Two more sessions gone, on citizen media and online free speech, and living with censorship. 12 speakers from Asia, the Middle East, and Africa, discussing Internet blockage, and the persistent pressure and demoralization that comes with continuing struggle with authority. Rather than list each (herds of bloggers doing this right in front of me), I’ll pull together some common threads:
Andrew Heavens on the death of the Ethiopian blogosphere. Censorship is more than being silenced, but personal attack to limit, silence, and entrap, to encourage self-censorship. Solutions more than just technical or legal, but cultural and social.
Au Wai Pang on Singapore. Psychology trumps technology. From the perspective of free speech taking root in society, what causes a change in psychology? What would you do if you live in a society whereby for all of free speech, people aren’t interested. How do you motivate people?
Razan on imprisonment of Syrian blogger Tariq Baiasi, and the failure of the FreeTariq campaign. Concepts of activism, volunteerism, freedom of speech are not well-defined, and have no empirical meaning in contemporary Syria. Campaign proposed actions without explaining why they were wrong, but this was not understood. This ties into social and self-censorship. Issue is not just what, but how we speak, or live. Censorship is social before it’s political.

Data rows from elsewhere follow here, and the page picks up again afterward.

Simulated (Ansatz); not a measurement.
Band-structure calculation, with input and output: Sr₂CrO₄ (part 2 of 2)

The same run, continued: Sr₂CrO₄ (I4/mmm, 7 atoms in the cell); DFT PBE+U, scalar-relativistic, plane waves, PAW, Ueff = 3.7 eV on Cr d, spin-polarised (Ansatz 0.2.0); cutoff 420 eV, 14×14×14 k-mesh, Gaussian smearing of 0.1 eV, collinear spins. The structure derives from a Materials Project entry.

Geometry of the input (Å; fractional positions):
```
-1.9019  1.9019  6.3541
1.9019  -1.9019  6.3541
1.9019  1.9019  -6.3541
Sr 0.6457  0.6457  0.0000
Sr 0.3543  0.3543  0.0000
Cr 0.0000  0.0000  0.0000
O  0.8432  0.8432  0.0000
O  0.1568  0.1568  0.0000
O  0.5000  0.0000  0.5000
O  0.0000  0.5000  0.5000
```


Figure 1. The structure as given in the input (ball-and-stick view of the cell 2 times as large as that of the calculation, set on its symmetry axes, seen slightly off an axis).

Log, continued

Ory Okollah of Kenya on covering the violence after the 2008 Kenyan elections. I had to moderate comments. There was a lot of hate speech going on, really nasty stuff. Afterwards, people saw blogs as a tool that propagates hate. So the good work people were doing got lost in all the negative language. It’s free speech, so people can write what they want, but at some point in a highly charged context, it becomes too much.
Point, over and over, is that the practice of blogging should never be considered in a vacuum; that it’s all tied into contexts and communities, and has relevance, life because of that. My preference would be to get rid of the term. A blog is just a template that lays out writing after all. Call it writing instead and the idea that it’s separate from context leaks away.